We are yet to realize that global intelligence agencies are facing serious problems in collecting preventable intelligence on the offensive plans of new Jihadi organizations.

To some extent they were successful in covering al-Qaeda when it was coordinating global terrorism since only one outfit and its affiliates had to be watched. However the problem became acute when al-Qaeda splintered and new outfits like Islamic State of Iraq and Syria (ISIS) appeared on the global scene spreading the message of “Do It Yourself Terrorism”.

Some American watchers had foreseen this trend even before 9/11. In 2000 former Rand consultant Bruce Berkowitz had said that Western intelligence bureaucracy which was able to satisfactorily predict Soviet moves during the Cold War, was finding it difficult to evaluate disparate terrorist organizations. It was easier to analyze the activities of a rival intelligence bureaucracy like the Soviet system which had predictable operating systems with only incremental changes. But they became helpless in facing terrorism which involved a variety of targets which were less hierarchically organized, widely dispersed and with no predictability.
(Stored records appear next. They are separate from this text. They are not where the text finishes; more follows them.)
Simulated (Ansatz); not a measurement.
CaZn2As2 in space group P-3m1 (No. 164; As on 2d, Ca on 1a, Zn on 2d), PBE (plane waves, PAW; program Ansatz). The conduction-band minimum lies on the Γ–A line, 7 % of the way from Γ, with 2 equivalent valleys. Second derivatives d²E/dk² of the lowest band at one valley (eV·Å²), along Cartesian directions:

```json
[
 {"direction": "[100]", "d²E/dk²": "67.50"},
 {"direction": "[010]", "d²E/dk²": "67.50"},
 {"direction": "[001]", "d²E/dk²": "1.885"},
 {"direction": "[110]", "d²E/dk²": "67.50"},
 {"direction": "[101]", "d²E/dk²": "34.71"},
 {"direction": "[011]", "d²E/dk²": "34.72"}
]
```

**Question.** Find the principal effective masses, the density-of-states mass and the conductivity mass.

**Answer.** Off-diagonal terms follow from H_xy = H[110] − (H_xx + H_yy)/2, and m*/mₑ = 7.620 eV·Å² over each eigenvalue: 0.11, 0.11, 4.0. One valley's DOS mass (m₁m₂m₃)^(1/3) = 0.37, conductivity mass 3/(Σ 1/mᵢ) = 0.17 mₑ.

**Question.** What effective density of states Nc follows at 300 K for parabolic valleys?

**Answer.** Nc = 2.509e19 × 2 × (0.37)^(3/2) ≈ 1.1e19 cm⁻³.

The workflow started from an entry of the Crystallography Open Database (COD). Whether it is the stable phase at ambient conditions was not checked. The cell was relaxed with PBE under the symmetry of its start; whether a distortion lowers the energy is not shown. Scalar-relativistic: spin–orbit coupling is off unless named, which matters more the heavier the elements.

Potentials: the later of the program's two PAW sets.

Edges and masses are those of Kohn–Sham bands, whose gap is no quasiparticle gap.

In 2006 former Pentagon official James Kitfield said that vigilance had become difficult when global militancy got attracted to bin Laden’s message “like distant and seemingly disconnected light particles respond in unison to an unseen wave." Since then leading Western agencies had tried to reorient their methodologies. However it would appear that even in 2015 the situation is no better as is evident by three ghastly incidents on June 27 spread over three continents involving 65 deaths of unsuspecting innocents.

Simultaneously Western intelligence agencies suffered a serious drubbing from different quarters during the last decade. Instead of allowing them time for recalibrating their methodology and strengthening the system, what they were forced to do was fire-fighting to ward off combined attacks from two greatest “leakers” in history. Wikileaks editor Julian Assange and former National Security Agency (NSA) and CIA employee Edward Snowden broke all national laws on betrayal of secrets by leaking official papers by perching on high moral grounds of an “Open Government”. Thousands of man hours were spent by US Intelligence leaders in defending their intelligence collection methods before the Congressional Committees and in explaining to foreign leaders why they had to undertake intrusive intelligence operations in foreign territories, including “Friendly Foreign governments” like France, UK or Germany.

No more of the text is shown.